Q. "How do I know what my pressure will be once I install a booster pump?"
A. Pump total pressure boost should be added to current household system pressure to determine total system pressure when boosted. Note: It is not recommended to exceed 80 psi total boosted household pressure. Example: Household system pressure before boost = 30 psi. Add the total pump pressure (for this example we'll use a pump that has a boost of +35 psi) so 30 psi + 35 psi = 65 psi. Your total boost after pressure would be 65 psi.

Q. "What is the difference between water flow and water pressure?"

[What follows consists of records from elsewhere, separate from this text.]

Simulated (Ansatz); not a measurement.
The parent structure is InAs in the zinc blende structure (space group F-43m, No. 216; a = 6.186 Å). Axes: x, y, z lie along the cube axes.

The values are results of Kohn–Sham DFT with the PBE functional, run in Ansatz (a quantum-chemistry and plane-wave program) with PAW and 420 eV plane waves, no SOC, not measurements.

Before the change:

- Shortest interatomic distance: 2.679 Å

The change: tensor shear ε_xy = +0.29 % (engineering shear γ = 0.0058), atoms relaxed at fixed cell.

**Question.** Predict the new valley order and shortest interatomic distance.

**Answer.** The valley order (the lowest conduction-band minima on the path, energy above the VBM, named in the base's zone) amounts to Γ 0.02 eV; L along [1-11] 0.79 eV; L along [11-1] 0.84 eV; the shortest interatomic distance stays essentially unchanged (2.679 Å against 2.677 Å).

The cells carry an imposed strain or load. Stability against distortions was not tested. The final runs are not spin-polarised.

A. Water flow refers to the amount of water coming out of a hose, faucet or other pipe fixture in a certain amount of time. Water pressure refers to the amount of force that is put on the water to make it move from one place to another, or to the amount of force the water exerts when coming out of the pipe. Water flow is the result of pressure on volume. Volume is the amount of water available for delivery, and pressure is the force exerted on it. For example if you have a pressure of 3 PSI forcing water through a 1/2" i.d. pipe it will have a lower flow rate than that same 3 PSI forcing water through a larger pipe.

Q. "My water is sandy and somewhat abrasive. Can I still use a booster pump?"
A. Pumping abrasive or sandy water can damage any pump's internal components. We suggest installing a sand separator before any constant pressure or boosting system if you have these water conditions. We have many sand separators for you to choose from. Please note: If you are considering adding a sand separator before the booster system you must make sure that your water system meets the minimum flow rate for the sand separator to function correctly.